A new UK policy establishes a commitment to providing victims of overseas bribery with compensation; however, important questions remain that will impact implementation.
The UK’s Serious Fraud Office (SFO), the Crown Prosecution Service (CPS) and the National Crime Agency (NCA) have released a joint statement in support of compensation for overseas victims of bribery, corruption, and other economic crimes. As set forth in the General Principles, which were published on 1 June, the UK enforcement agencies have committed to consider whether victim compensation is appropriate in “all relevant cases,” including those resolved by prosecution, a deferred prosecution agreement (DPA), or a civil settlement. Both aggrieved governments (and their instrumentalities) and corporates facing potential bribery-related inquiries should therefore be aware that the UK government will very likely at least consider victim compensation in any bribery resolution; however practical questions remain that will impact implementation.

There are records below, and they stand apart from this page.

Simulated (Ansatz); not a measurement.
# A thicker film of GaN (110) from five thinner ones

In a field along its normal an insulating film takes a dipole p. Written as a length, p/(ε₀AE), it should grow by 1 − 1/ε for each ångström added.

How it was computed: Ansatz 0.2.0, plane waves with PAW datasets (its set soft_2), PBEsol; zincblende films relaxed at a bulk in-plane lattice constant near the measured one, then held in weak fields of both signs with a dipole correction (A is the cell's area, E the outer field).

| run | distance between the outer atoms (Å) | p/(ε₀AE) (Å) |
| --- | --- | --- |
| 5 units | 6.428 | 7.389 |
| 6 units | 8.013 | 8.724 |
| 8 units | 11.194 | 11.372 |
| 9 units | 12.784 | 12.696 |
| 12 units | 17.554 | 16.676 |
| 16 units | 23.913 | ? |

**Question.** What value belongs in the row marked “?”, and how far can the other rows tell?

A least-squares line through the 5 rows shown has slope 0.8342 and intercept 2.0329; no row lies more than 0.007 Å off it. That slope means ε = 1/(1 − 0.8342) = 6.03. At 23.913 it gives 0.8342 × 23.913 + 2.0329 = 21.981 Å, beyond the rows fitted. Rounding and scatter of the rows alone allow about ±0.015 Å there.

In cases resolved through prosecution, the General Principles stipulate that the CPS and SFO will seek remedies under the Proceeds of Crime Act 2002 or the Powers of Criminal Courts (Sentencing) Act 2000 for compensation. In cases resolved with DPAs or through civil settlement, the agencies agree to seek compensation as part of the agreement with the accused.
The General Principles provide that the agencies will work with other government ministries including the Department for International Development, the Foreign Commonwealth Office, the Home Office and Her Majesty’s Treasury to identify potential victims overseas, asses the case for whether compensation is appropriate and, if so, craft a transparent compensation plan.
Notably, although the General Principles reflect an increased commitment to providing compensation in cases of bribery, the UK has provided compensation on at least five occasions in cases of overseas bribery since 2014. For example, in its prosecution of the former Secretary of Transport and Public Works in Macao, the CPS ensured that approximately £28.7 million was returned to the Macao Special Administrative region. Additionally, smaller sums have been paid directly to the governments of Tanzania and Kenya (for £4.9 million and £349,000, respectively) as compensation for bribery schemes that targeted these nations. In a separate case, £4.4 million recovered for corruption in Chad was provided to the Department of International Development for investment into projects to alleviate poverty in Chad.
The policy landscape, and certainly what actually happens in practice, has been less clear on the other side of the Atlantic. The US serves as an important reference point as the trend towards increased multi-jurisdictional enforcement continues. On the one hand, US law is generally favorable to victim compensation; a 1996 federal statute makes restitution mandatory in criminal prosecutions brought under a wide variety of federal laws. In addition, the US Attorney’s Manual, which sets forth policies and procedures to be followed in federal criminal prosecutions, provides that, in conducting plea negotiations, prosecutors should consider “requesting that the defendant provide full restitution to all victims of all charges contained in the indictment or information, without regard to the counts to which the defendant actually plead[s].”
Nevertheless, and despite the number of enforcement actions under the US Foreign Corrupt Practices Act (FCPA), only a small collection of bribery cases in the US have involved victim compensation. The restitution statutes do not directly apply to the core FCPA statute and only apply when the case includes a conspiracy or other charge under Title 18 of the United States Code, such as money laundering. In addition, many FCPA cases are resolved with deferred prosecution agreements or non-prosecution agreements, which do not trigger the mandatory restitution provisions. Interestingly, the US authorities have from time to time been reluctant to consider foreign governments “victims” of bribery offenses entitled to restitution. For instance, in one contested case, a state-owned enterprise from Costa Rica sought compensation in US court for being the victim of a bribery scheme. The US Department of Justice argued that the Costa Rican government entity was in effect a “co-conspirator” in the bribery scheme and not a “victim” entitled to restitution. Accordingly, restitution has been provided to foreign governments only in a small minority of FCPA cases.
While the General Principles appear to put the UK out in front of the US in establishing a framework for compensating victims in bribery cases, open questions remain. For instance, the government’s factors for assessing whether a case is suitable for compensation or the compensation amount remain unclear. Further, the UK has not yet clarified how it will address facts if it believes the foreign government is arguably not blameless in the misconduct.
Regardless, already in the US and now in the UK, companies will need to consider how restitution or compensating victims may impact a negotiated resolution, including whether doing so provides an opportunity to fully resolve, as part of a global resolution, any civil claims a foreign government may have.